Dr Roy Spencer has done an interesting experiment using two containers with water above which one has a silver foil which partly obscures the container from the cold sky.
This shows that water exposed to a higher radiant temperature is warmer. However, reading the comments I found some people arguing that this didn’t prove IR could heat water.
The controversy
For those who do not know, the controversy arises because IR is absorbed in the top few um of the water which evaporates off and/or because some people don’t believe in IR. This is all part of the argument that “back radiation” either doesn’t exist or cannot heat the sea. I usually keep away from the arguments, because back radiation exists. But this concept comes from greenhouse warming models which I describe as “noddy science”. They are just bad physics, not because of back radiation but for other reasons. So I have a lot of sympathy for those who don’t like these “backradiation” models of how greenhouse gases work and try to find fault with them.
Also, I don’t think the argument about heating water is completely daft – but I wish those who argue above water heating spent more time doing practical experiments and less time arguing the theory.
The Story
As I drank my whisky last night I thought “This is easy to prove”
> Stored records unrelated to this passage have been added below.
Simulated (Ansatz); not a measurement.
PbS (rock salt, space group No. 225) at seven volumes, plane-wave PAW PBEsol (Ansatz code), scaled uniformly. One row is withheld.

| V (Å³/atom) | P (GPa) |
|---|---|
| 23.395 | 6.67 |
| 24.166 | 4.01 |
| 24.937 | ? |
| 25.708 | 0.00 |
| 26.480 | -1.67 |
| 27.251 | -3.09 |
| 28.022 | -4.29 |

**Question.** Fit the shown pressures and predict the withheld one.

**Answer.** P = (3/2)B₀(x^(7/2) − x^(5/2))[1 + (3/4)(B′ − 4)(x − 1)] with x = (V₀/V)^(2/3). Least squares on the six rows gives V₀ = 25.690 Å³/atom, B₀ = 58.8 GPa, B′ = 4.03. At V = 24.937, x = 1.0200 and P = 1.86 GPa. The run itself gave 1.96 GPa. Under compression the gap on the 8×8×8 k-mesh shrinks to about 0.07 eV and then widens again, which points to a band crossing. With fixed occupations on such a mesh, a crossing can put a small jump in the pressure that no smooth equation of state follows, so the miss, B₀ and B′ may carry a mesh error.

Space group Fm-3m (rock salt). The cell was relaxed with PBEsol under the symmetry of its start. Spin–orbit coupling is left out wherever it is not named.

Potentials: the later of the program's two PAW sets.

I filled a tray ~1cm deep with cold water (at 18.6C using IR thermometer – which is possibly a few degrees higher than I expect, but perhaps it was sitting in a pipe). I put it under the grill which I then turned on as per this exhaustively researched experimental set up:
I set the timer to 5 minutes and then after five recorded the surface temperature without moving it – so when still irradiated. The IR thermometer read 63C. I then removed it – which inevitably stirred it, the IR thermometer read around 50C, I then gave it a good shiggle to ensure it was mixed up and it still read around 50C.
The 63C was at a low angle with IR still present and probably raised by reflected IR – but it might be interesting to repeat it with deeper water to see if there was noticeable surface warming. But the key measurement of bulk temperature had definitely increased by a good 30C.
For interest I measured the various surfaces inside the grill and they varied from 30 to 60C. The 30C was at the far end which had much less radiant heat, but was in much the same air temperatures. So, this is the worst case scenario of “air heating”. Air heating cannot explain the increase in the water.
The 60C was the surface closest to the tray – so it was being heated, but only to a very similar temperature as the water.This shows that IR was heating both the side surface and water in a similar way. And clearly there was no significant temperature gradient that could explain the rise in temperature of the tray from the surrounding surface.
I then touched the grill base and confirmed it was much cooler than the heated water (so no conductive transfer from the base – probably the reverse).
And whilst I did not measure it directly, the hotter air leaving the grill remained pretty cool and certainly not high enough to heat the water this quickly. (It would be like trying to make toast on a central heating radiator!)
Heating was not from visible!
Finally, to avoid some comments on visible heating, the grill was so dark I had to use a very long expose (~10seconds). The element was actually much darker than the picture suggests.
This tells me that the intensity of the visible was less than if I had left the tray exposed to the kitchen light.
Having worked with LED lights, I can be very confident the light level was much lower than a 20ma LED. This means the available visible heating was much less than 20mw and probably less than 1mw. So the visible was around 1millionth that of the IR and if anyone even suggests the heating was visible red, …
Conclusion
IR certainly heats water from above: and if the effect is just at the surface, then thermal conductivity rapidly transfers that heat into the bulk of the water.
It might be worth trying this with deeper water. But I can probably calculate it quicker (see: Caterpillar III) than the ~20min experiment would take with deeper water ~5cm deep.